I know that I have never really felt my age and the post I am going to write today can be easily brushed off by terming it ‘escapist’. Yet, there is something more to it than meets the eye.
A month ago, I turned 30. Some say that age is just a number, while some say a woman should not reveal her age. I don’t agree with both groups. I don’t think that age is just a number, because every time we turn another day older, we have lost another day to time. We have lost another day to do something different, to do something better, something more. And no, we definitely do not need to hide our ages because it is not only insulting to our intelligence but also teaches us that it is okay to be dishonest and pretend that age has everything to do with beauty.

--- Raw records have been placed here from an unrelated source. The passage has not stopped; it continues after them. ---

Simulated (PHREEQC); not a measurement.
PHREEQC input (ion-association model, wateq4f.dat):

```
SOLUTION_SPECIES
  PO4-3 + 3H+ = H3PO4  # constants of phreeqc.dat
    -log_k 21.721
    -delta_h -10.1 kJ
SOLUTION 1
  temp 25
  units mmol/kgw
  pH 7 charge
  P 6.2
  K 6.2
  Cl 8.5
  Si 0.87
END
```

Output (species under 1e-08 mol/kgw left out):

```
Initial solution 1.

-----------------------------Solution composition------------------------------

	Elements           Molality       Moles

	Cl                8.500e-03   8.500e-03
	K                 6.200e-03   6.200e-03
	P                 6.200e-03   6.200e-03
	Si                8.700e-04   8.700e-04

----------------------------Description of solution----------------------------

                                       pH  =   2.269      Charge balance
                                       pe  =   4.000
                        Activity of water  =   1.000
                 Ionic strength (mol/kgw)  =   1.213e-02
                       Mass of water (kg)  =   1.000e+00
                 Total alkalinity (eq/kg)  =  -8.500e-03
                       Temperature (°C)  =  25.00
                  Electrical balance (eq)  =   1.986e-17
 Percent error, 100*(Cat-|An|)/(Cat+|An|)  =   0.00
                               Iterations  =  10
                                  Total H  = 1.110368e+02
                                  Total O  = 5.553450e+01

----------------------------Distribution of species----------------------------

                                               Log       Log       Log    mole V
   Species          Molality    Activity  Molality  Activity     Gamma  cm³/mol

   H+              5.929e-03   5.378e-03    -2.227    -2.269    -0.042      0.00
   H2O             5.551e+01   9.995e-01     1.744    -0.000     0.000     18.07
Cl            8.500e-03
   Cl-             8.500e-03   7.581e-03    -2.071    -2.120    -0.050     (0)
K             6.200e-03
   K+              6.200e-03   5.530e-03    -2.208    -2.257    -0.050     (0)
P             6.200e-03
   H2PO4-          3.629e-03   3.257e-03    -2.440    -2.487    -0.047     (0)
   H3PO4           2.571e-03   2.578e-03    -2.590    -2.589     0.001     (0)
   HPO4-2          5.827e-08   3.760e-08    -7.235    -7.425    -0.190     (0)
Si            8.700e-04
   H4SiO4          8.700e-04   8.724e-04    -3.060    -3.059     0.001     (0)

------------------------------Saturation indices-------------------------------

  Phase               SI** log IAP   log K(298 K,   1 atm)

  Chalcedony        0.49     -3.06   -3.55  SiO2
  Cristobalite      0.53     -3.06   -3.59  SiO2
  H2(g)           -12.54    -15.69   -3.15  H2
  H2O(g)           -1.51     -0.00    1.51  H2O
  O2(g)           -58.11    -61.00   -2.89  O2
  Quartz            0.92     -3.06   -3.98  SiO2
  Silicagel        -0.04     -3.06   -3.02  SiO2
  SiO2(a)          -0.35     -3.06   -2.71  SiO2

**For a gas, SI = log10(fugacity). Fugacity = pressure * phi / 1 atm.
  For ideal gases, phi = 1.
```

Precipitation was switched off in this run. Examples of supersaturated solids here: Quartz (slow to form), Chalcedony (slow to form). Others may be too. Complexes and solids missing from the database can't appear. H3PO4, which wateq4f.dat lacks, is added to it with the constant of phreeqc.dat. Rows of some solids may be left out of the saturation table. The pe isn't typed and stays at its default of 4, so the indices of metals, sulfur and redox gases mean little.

But the problem lies in the fact that I don’t think I am where I thought I would be once I reached the third decade of my life. It’s not that I am disappointed or regret anything. No, I don’t. And yet, I guess I thought I would have made at least one trip abroad by this time. May be saved more. Or been a better cook. Or even sing better.
Well, the singing part is mostly my fault, because I have stopped practising, and I hope to begin someday all over again. As for the cooking part, I try to whenever I can, and just like most people who have the luxury of hiring a cook, I like to try experiments and not the traditional dishes. But I need to concentrate on the day to day food as well, because it seems like these are the toughest ones. No, I haven’t taken any trip abroad yet, and I have not really saved up much. But the fourth day of the new year should be a good time to start doing so. And as for a trip, I did travel all by myself last year, which can be considered a real achievement for somebody coming from a protected household as mine. Well, come to think about it, I am really proud of that one trip to Bangalore.
And so, we come to the end of yet another post. I guess I just run out of things to write once I sit down and write. And at other times I have so much going on in my head. So it can be a good idea if I write down things at the moment and try to write them down late one.